Spam is a problem that never goes away. Email spam. Comment spam.
I'd like to introduce you to Project Honey Pot.
By the way, three quick comments about the links to Project Honey Pot in this article. (i) They have a "referrer" query string in. They don't have an affiliate scheme that pays out real money. It just gives what they call "karma" to my user account: They like to keep track of what their users give back to the project, and referring others to their site is one way to pay it forward. (ii) I find, semi-frequently, that their site is down with nginx "bad gateway" errors. If you get that problem, try again in 5 minutes, and the site should be back up. (iii) They don't use https. They should.
What Is Project Honey Pot?
Here's how they describe themselves:
Project Honey Pot is the first and only distributed system for identifying spammers and the spambots they use to scrape addresses from your website. Using the Project Honey Pot system you can install addresses that are custom-tagged to the time and IP address of a visitor to your site. If one of these addresses begins receiving email we not only can tell that the messages are spam, but also the exact moment when the address was harvested and the IP address that gathered it.
I'm going to have a go at explaining more clearly what they do, and how it works:
How Do They Collect Data?
A "honey pot" is a web page, email address, or other online service that you want spammer / abusers to visit. Typically, you want this so that you can identify who they are, and block them, or so that you can learn about how they work. You could create your own honey pot webpage or email address, and block any abusers you find. But that will be very ineffective: Spammer may only visit your site once, and by then it's too late.
Project Honey Pot invites website owners to create a honey pot page on their site. This page will, most frequently, contain an email address that spammers will harvest. No genuine emails will be sent to that address, so any email sent to that address is spam. By using a unique email address each time that honey pot page is served, Project Honey Pot can work out exactly which visit to your site led to the address being harvested. They can then analyse the visit, to work out how to block that same spammer / harvester in future.
Sometimes, the honey pot pages will contain other things, maybe a fake contact form, or a fake form to leave a comment. Again, anyone who completes that form is a spammer.
What Do They Need?
To run this infrastructure, they need people to donate two kinds of technology:
- Webmasters can donate a webpage on their site to act as a honeypot. It's dead easy. Most websites run on servers that can serve PHP pages. You can log into your account on the Project Honey Pot site, and they'll walk you through creating a bespoke .php file for your site. Install it in a directory of your choice, activate it, and it's good to go. If, for some reason, your web host doesn't serve PHP pages, choose between ASP (.NET), Perl, Python or a few others.

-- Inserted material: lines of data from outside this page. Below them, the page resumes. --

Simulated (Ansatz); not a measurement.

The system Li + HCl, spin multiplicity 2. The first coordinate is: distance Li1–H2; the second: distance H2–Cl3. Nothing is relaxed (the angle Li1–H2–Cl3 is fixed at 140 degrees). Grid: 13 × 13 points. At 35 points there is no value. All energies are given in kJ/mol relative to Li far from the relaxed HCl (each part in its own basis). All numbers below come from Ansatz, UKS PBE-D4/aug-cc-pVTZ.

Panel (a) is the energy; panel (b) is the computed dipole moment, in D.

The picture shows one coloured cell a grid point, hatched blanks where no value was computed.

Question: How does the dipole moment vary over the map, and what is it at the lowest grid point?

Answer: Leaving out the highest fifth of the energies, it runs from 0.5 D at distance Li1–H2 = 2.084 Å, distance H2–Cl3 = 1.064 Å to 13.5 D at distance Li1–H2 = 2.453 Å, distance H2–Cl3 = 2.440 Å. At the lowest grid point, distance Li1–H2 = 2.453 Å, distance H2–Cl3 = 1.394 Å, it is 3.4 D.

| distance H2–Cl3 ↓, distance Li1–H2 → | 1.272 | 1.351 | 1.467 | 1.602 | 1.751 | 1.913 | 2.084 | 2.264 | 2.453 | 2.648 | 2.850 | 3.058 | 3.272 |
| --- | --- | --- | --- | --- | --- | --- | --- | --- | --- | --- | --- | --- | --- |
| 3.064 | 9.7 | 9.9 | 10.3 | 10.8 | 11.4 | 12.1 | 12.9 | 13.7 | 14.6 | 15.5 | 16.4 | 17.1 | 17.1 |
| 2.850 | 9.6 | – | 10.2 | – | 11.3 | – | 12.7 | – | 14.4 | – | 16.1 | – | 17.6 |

- Domain registrants can donate an MX record. Project Honey Pot need a plentiful supply of email addresses, so that each visit to a honeypot can present a unique email address. For that, they need lots of domains (or subdomains) where all email sent to that domain can go to their mail servers to be analysed. (If they only had a few domains that they used repeatedly, spammers would learn the domains never to send to). Many domains never need to receive email, so can afford to send their email to Project Honey Pot servers instead, and any domain could do this for a subdomain created for this purpose.
If lots of people donate those things, they'll have lots of web page honey pots, and lots of email addresses, and they can harvest lots of data about the activities of spammers.
Some website owners can't (or don't wish to) install a honey pot page of their own. Project Honey Pot will give you a "quick link" instead: You can link to someone else's honey pot page. That way, you can still help generate bot traffic for the honey pot pages.
How Do You Use Their Data?
So Project Honey Pot gather lots of data, crowd-sourcing it, on spammers and their activity. How can you make use of this to prevent spammers visiting your website?
They offer an HTTP Blacklist (or http:bl) service. This provides an API whereby you can query their database to find out if a given visitor is likely to be a spammer. This uses DNS, so each query is relatively quick. You can decide how aggressive this check will be. They return a threat rating for any given IP address that tells you just how much spam activity they've seen from that address. You can decide how high the rating must be before you block the visitor.
To use their http:bl service, you need an API key. For that, you need to create an account at Project Honey Pot. You also need to be an active contributor to their project, which is entirely reasonable. You do this by any one of the following:
- Running your own honey pot
- Giving them an MX record
- Referring other people to their website
Those who help the service to run can use its data to protect their own sites.
How To Use Project Honey Pot in Drupal
Lastly, how do you use the http:bl service in a Drupal site?
In one of two ways.
Option 1: Implement Bad Behavior. I know — it's misspelt.
Bad Behavior is a set of PHP scripts which prevents spambots from accessing your site by analyzing their actual HTTP requests and comparing them to profiles from known spambots. It goes far beyond User-Agent and Referer.
There is a Bad Behavior Drupal module.
- It's a mature project, with some experienced Drupal contributors behind it.
- It's dead-easy to install.
- If you use Drush, enabling the module will automatically download the Bad Behavior libraries.
- The issue queue and git repository both suggest that the module is very minimally maintained. (Last commit: 21 Oct 2014)
- New versions of the Bad Behavior library take forever for the module to support officially. [The most recent version of Bad Behavior is 2.2.19 released 25 Aug 2016. The module asks for 2.2.15, released 24 Dec 2013.]
- Only Drupal 7 is supported, with no hints of work on Drupal 8 even being planned, let along begun. That's a shame: It's a good module, and a good library.
What's this got to do with Project Honey Pot? Bad Behavior implements support for Project Honey Pot. It's optional — you can use Bad Behavior without Project Honey Pot. But right there, within your Drupal module configuration settings, you can set the Project Honey Pot API key, and you're away.
Option 2: Use the Project Honey Pot module
There is an http:bl module. It says it's minimally maintained, but there's an active Drupal 8 (-dev) branch. The last commit (at time of writing) was April 10 2017 for 8.x-1.x and March 25 2017 for 7.x-1.x. This will allow you to use http:bl directly in your Drupal site.
The project page says "http:BL has been adopted for use to enhance protection on Drupal.org." I'm unclear whether the module itself is in production use on drupal.org, or whether that claim merely refers to the http:bl service.
Over To You
Comments are open. If you've got experiences of Project Honey Pot (good or bad), with or without Bad Behavior, please pile in.
I'll monitor this site to see how effective it is at reducing spam. What I'm watching for is a reduction in the number of spam attempts that Mollom has to block.